Interview by Eidia Amin.
Most of us are “Instagram” folk. We love the “hashtags,” the number of likes, and the increasing number of followers. Well, I signed up for the ride myself a few months ago. This subscription was not an act based on the dire need to start posting images, but credible to a completely different curiosity. On a particularly bland NYC evening (Yes, there are times when you cannot find anything to do in this place.), I found myself scanning through an Instagram profile belonging to a particular Bollywood star. I have seen thousands of photographs of this star; however, her Instagram images were personal. My reaction: “Oh my god! She has an awesome coffee table.” Alright, maybe it was a little more than just that. Arriving to the point, there was a particular photograph (the Instagram post was a screenshot of the actual image) of the individual that was in complete contrast to most of her posts. Surpassing the notion of “celebrity,” this image transcribed itself with a specific mentality. This mentality belongs to Mumbai-based photographer, Ishaan Nair. Ishaan Nair has photographed a wide array of Bollywood celebrities, spanning the genres of commercial, editorial, and personal projects. I had the privilege of learning about Ishaan’s journey in photography, as he shared his thoughts on initial struggles, success, the print industry, and his future ambitions.
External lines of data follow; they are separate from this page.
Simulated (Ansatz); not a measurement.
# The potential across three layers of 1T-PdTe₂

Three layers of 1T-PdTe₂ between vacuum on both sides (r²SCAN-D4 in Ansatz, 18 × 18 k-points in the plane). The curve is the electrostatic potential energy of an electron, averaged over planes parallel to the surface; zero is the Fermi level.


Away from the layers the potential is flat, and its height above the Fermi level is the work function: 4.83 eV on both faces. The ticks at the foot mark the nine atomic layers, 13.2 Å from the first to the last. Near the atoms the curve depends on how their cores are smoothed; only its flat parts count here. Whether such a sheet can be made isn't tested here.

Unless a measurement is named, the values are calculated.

You have described yourself as a “photographer: a boy with a camera who got lucky.” How did this happen?
My life has unfolded rather serendipitously, a comedy of errors of sorts. Always been in the wrong place, at the right time. I took a picture of the wrong girl backstage, and got yelled at. Used whatever little charm I had, stuttering, “but you look beautiful,” and was dragged to head of PR for MAC Cosmetics, Dubai. Landing my first gig as resident photographer for MAC Cosmetics, covering backstage in India. I haven’t looked back since. Also, I’ve been very fortunate encountering almost “patron- like” friends [like film journalist and screenwriter Sukanya Venkat] who believe in the voice of my work, and spend a lot of their energy circulating my images. I make it sound easy, but there were many years of baby portraits, silly events, and socialite party documentation. Before I got where I am now, it was hard work, but that’s just how life unfolds itself.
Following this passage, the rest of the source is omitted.